September 5, 2008 / 1:09 PM / 10 years ago

Toronto index set for more losses, jobs, oils eyed

* Weak U.S. jobs data could hurt Toronto stocks

* TSX index has already fallen 957 points this week

* Further drops in oil and gold add to negative sentiment

TORONTO, Sept 5 (Reuters) - Toronto’s main stock market index was seen falling further at the open on Friday after dropping more than 900 points so far this week, with weak commodity prices and more evidence of a slowing U.S. economy likely to rattle investors.

The market is likely to take its cue from U.S. data that showed the labor market in August contracted more than economists had expected, adding to a big drop in nonfarm jobs in July.

Partially offsetting the dreary economic report from the United States, Canada’s largest trading partner, was a domestic report showing modest job creation in August after heavy losses in July.
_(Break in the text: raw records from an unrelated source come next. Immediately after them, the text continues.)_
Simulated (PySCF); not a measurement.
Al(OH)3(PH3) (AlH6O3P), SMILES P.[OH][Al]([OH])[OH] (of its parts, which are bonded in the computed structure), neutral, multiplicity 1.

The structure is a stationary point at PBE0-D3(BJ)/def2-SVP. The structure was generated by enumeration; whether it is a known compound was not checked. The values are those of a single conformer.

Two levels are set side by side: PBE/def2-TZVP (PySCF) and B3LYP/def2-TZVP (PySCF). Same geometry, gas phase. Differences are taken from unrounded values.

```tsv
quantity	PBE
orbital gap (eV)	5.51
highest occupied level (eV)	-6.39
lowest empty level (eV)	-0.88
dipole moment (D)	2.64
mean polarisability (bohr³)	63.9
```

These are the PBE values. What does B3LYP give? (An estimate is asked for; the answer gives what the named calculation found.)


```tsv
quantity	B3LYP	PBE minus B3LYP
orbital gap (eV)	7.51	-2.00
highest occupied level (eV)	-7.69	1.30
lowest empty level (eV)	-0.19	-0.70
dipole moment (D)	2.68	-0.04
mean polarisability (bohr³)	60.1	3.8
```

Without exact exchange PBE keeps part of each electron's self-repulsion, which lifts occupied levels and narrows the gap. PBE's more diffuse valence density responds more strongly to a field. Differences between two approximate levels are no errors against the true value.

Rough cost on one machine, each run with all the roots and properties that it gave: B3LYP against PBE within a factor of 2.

The data helped ease fears that Canada’s economy was slowing faster than expected, an impression fanned by a weak July labor report.

“I’m not sure it’s wise to trade off these (U.S) numbers, but you really have to follow what the market is doing and what the market is telling me right now is that they are not really happy with another deep monthly decrease,” said Steve Ibel, an institutional trader at Beacon Securities in Halifax, Nova Scotia.

While the jobs numbers will likely dominate the mood of the market, investors will also focus on the continued weakness in the key commodity prices.

The Toronto Stock Exchange’s S&P/TSX composite index .GSPTSE has lost 957 points so far this week as weakening oil and metal shares weighed on the market. In Thursday’s session the TSX slipped 323.58 points.

The index’s key materials and energy groups account for more than 60 percent of its overall weighting.

“Initially we are going to come down here. It is just a question at what level the bargain hunters come in,” said Ian Nakamoto, director of research at MacDougall, MacDougall and MacTier.

“There is no doubt there is a bit of panic selling out there right now.”

The weak price for oil was expected to exacerbate the declines on Friday as the price for the commodity was down 0.9 percent at $106.94 a barrel on falling demand and a stronger U.S. dollar.

Gold could also weigh on the market as the precious metal fell under the key $800-an-ounce mark also on the strong U.S. dollar and falling oil prices.

Among individual stocks, Bombardier Inc (BBDb.TO) could see interest after it said its two key division won orders worth $236 million.

Bombardier dropped 7 percent on Thursday, despite announcing quarterly results that topped expectations, after warning that demand for corporate jets could slow. ($1=$1.07 Canadian) (Reporting by Scott Anderson; Editing by Frank McGurty)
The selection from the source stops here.